Capping an already remarkable week that left presidential candidates feuding over spouses, Republican Sen. Ted Cruz on Friday blamed rival Donald Trump for planting a story in the National Enquirer that asserted Cruz had carried on several extramarital affairs.
Cruz strongly denied the report, which quoted Trump adviser Roger Stone. “I want to be crystal clear: these attacks are garbage,” the Texas Senator wrote in a Facebook posting. “For Donald J. Trump to enlist his friends at the National Enquirer and his political henchmen to do his bidding shows you that there is no low Donald won’t go.”
Trump said in his own Facebook post that he did not plant the story and has not yet read it. “Ted Cruz’s problem with the National Enquirer is his and his alone, and while they were right about O.J. Simpson, John Edwards, and many others, I certainly hope they are not right about Lyin’ Ted Cruz,” Trump wrote. But a Trump ally, columnist Adriana Cohen, was ready to repeat the accusations. Cohen confronted one of Cruz’s alleged mistresses—live on CNN, where the woman is an analyst. The woman denied that sort of relationship.
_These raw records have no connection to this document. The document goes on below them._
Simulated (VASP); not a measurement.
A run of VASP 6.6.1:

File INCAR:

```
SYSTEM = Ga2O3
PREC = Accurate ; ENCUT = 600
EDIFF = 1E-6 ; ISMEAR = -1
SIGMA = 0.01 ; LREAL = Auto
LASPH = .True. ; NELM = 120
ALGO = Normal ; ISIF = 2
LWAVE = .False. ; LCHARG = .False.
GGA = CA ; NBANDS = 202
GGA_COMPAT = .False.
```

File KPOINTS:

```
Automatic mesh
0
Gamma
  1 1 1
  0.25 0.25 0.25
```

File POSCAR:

In a campaign that already has seen candidates sparring over the size of their genitals, it really should not have come as a shock that the candidates are now debating the merits of an Enquirer story, let alone pushing it as though it were as valid as any reason to vote for or against a candidate. And with 227 days until Election Day, there’s no telling just how much more afield this campaign will go. There’s little reason to expect serious policy discussions to play a major role, at least at the moment.
Instead, they were forced to defend their spouses, who at times were treated like props in the campaign. The Republican Party is already facing an uphill climb to reach female voters who could help make history and elect the nation’s first female President in Hillary Clinton, and the spat was unlikely to help the GOP. Republicans were watching the disagreement unfold as the likelihood of a contested nominating convention became increasingly likely.
The latest installment of an at-times juvenile contest played out Friday, as a visibly angered Cruz also spoke to reporters in Wisconsin. He called the report a “tabloid smear” and “lies” at a news conference. “Trump may be a rat, but I have no desire to copulate with him,” Cruz said.
The bad blood between Cruz and Trump has been getting stronger in recent days. Earlier in the week, Trump suggested that he might “spill the beans” about Heidi Cruz if a pro-Cruz super PAC continued to post nude photos of Melania Trump from her days as a model. Yes, the potential future First Lady of the United States has posed for nude photos. No, the pro-Cruz super PAC did not stop using them.